Show that $∃x[∀yLxy ⇔ ∃z¬Lxz]$ is a contradiction. I know that to prove contradiction, I need to prove that $∃x[∀yLxy ⇔ ∃z¬Lxz]$ can derive $y$ & not $y.$
I got stuck at formulating the contradiction, because I don't know if $∀yLxy$ is the same as $∀zLxz$ intuitively. I think these two are different, but the contradiction I'm thinking about requires these two to be the same.
 A: The statement $$\exists x[\forall y Lxy \leftrightarrow \exists z \neg Lxz]$$ says that there is some object $x$ for which $$\forall y Lxy \leftrightarrow \exists z \neg Lxz$$ is true. So, if we call that object $a$, we get that
$$\forall y Lay \leftrightarrow \exists z \neg Laz$$
and by the quantifier negation law that means:
$$\forall y Lay \leftrightarrow \neg \forall z Laz$$
and now you see the contradiction: the left side says that $a$ stands in relation $L$ to every object, and yet the right side denies exactly that
(and yes, the fact that $y$ is used on the left side, and $z$ on the right side makes no difference: just as $\forall x P(x)$ and $\forall y P(y)$ say exactly the same thing .. variables are just 'dummy placeholders')

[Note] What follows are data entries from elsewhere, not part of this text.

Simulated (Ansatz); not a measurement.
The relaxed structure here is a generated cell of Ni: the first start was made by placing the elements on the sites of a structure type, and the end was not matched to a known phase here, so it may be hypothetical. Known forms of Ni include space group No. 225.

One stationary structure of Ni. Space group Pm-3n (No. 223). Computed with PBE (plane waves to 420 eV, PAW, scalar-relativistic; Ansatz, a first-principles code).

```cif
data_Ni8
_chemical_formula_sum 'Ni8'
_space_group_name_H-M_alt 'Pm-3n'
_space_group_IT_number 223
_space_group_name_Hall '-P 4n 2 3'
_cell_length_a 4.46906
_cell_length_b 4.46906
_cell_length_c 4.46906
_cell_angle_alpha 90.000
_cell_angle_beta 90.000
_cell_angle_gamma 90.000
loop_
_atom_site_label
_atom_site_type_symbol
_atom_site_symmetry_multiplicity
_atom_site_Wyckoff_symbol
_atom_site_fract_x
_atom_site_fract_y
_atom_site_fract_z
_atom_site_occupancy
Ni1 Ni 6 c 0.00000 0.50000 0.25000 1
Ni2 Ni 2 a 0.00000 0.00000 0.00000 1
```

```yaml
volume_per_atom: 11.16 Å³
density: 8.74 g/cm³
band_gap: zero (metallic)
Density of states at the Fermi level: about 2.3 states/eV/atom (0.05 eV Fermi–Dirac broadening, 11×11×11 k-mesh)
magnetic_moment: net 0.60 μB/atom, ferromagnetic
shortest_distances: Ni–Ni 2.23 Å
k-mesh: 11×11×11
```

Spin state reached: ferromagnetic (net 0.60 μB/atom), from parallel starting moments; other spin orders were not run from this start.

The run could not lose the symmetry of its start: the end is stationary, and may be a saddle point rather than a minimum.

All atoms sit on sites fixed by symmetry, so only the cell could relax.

Now, not knowing how exactly (formal proof? truth tree? formal semantics? A more informal argument of the kind I just showed?) you are being asked to show that the statement is a contradiction, I can't help you any further, but hopefully you'll be able to take this line of reasoning and transform it into the kind of proof you are supposed to create.